Well, like everyone we knew, we were foodies with opinions. Somehow it came with the privileged territory of modern life. Despite the graphs and sombre statistics of economic pundits that Australia was living on borrowed money and on borrowed time, this hadn’t permeated to the general populace. Cafés and restaurants, at least in our neck of the woods, were always full. Not everyone, it seems, was sitting down to a mini rijstafel and pisang goreng in Bali, or a 12-course meal on the Queen Mary. Discretionary income, such as it was, flowed through the eating and drinking establishments of Fremantle. Somewhere, Epicurus must be belching in satisfaction.
‘Gotta go,’ said the Coach, stuffing down the last remnants of his lemon tart. ‘Clients await me.’
We may have wondered how surf-loving migrants awaiting their lesson had become ‘clients’. But nobody spoke. By now we were well accustomed to the Coach’s strict schedules.
‘All this talk of food is making me hungry,’ said the Kid, staring at his Apple watch. ‘Luckily we are going out to lunch at……..’
‘Don’t dare say it’. I put a cautionary finger to my lips, not wanting the mention of some Western Suburbs eatery to initiate any last-minute conflagration. It had been a good morning. For the most part we had stayed local, even though our thoughts may have drifted further afield. No politics, no Trump-bashing, no deep analysis of the opinion columns of the Australian, no grandiose discourse on solving the problems of our poor planet. All of that could wait another day.

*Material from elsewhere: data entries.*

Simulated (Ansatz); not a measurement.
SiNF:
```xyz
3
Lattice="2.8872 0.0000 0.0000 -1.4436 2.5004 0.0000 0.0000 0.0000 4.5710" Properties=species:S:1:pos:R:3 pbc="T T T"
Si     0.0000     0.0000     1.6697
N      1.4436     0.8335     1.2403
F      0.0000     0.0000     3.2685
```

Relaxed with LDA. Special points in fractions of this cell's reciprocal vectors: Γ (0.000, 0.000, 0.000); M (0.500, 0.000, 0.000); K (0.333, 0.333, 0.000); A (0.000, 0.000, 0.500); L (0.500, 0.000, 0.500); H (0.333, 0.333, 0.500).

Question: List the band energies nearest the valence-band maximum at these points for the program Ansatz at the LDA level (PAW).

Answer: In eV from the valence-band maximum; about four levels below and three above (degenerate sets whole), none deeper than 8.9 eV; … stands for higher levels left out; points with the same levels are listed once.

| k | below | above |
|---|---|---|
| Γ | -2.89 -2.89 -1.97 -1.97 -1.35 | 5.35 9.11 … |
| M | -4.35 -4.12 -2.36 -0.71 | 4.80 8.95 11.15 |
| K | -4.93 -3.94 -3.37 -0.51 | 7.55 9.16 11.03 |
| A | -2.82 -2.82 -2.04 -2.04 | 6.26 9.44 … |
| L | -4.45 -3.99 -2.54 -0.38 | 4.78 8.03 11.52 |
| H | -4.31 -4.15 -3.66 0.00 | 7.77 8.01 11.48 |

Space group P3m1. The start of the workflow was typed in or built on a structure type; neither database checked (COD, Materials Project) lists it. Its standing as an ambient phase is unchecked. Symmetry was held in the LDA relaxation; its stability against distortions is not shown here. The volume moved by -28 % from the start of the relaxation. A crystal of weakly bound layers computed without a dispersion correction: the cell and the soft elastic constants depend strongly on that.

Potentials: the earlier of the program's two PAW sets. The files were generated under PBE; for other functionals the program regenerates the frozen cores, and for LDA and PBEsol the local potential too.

I bade farewell to my companions and turned to the sports pages of the West. Half the Dockers were in rehab after operations. The able-bodied were sprinting kilometres in summer heat. I guess they now caffeinate in the vast expanses of Cockburn Central, eschewing old haunts in Freo. That’s change for you.
Nostalgia dies hard. But not necessarily around food. Disloyal it may be, but I wouldn’t exchange an almond croissant from the Wild Bakery for my grandmother’s lamington. Neither would I swap a lunch at Bread in Common for the meat and three veggies of my childhood. Is that the positive play of evolution – you tell me?